Fishermen on the Sea of Galilee in Israel have been hauling in nets brimming with fish since Biblical times—the disciple Peter filled his nets to the point of breaking after Jesus showed him where to cast. But now, the Israeli government says overfishing has put an end to the bounty, and a two-year ban on fishing is the only answer (short of another miracle, one assumes).
Israel’s cabinet approved the ban last month in hopes that depleted fish stocks in the freshwater lake where Jesus walked on water will bounce back. As recently as 2005, the BBC reports, nearly 300 tonnes of St. Peter’s fish—a species of tilapia popular with tourists—were caught every year. Last year, only eight tonnes were pulled in. The decline, according to the Ministry of Agriculture, is a result of a decade of unregulated fishing and the use of illegal fine-mesh nets that catch fish before they can reproduce. “We are just before a catastrophe,” said Chaim Anjioni, director of fisheries. “We need to stop fishing to give the small fish a chance to grow.”

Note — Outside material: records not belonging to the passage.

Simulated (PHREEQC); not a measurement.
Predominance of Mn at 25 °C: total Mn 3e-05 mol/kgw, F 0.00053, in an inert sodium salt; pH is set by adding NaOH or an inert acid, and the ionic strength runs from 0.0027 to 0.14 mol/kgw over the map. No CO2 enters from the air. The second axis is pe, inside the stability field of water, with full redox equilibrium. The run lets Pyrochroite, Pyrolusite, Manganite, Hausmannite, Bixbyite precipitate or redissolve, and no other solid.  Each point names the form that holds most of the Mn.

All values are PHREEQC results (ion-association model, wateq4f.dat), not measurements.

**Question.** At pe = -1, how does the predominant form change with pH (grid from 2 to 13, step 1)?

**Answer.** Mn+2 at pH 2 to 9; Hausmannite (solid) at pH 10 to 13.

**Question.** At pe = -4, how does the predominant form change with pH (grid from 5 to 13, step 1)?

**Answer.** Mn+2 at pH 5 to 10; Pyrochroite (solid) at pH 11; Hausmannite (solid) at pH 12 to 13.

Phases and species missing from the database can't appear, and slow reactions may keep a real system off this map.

The reaction to the ban among roughly 200 licensed fishermen has been mixed. Some see the moratorium as regrettable but necessary, while others blame the drop in stocks on an increased cormorant population or low water levels. Scientists, however, say overfishing is clearly the leading factor; up to 80 per cent of fish caught in recent years were under legal size limits, according to one study.
Speaking in his cabinet, Prime Minister Benjamin Netanyahu assured those put out of work by the ban that financial support will be available: “We will support the fishermen and make sure the lake is restocked with fish.” He also reminisced over days spent fishing on the Sea of Galilee as a boy: “The fish were excellent,” he said.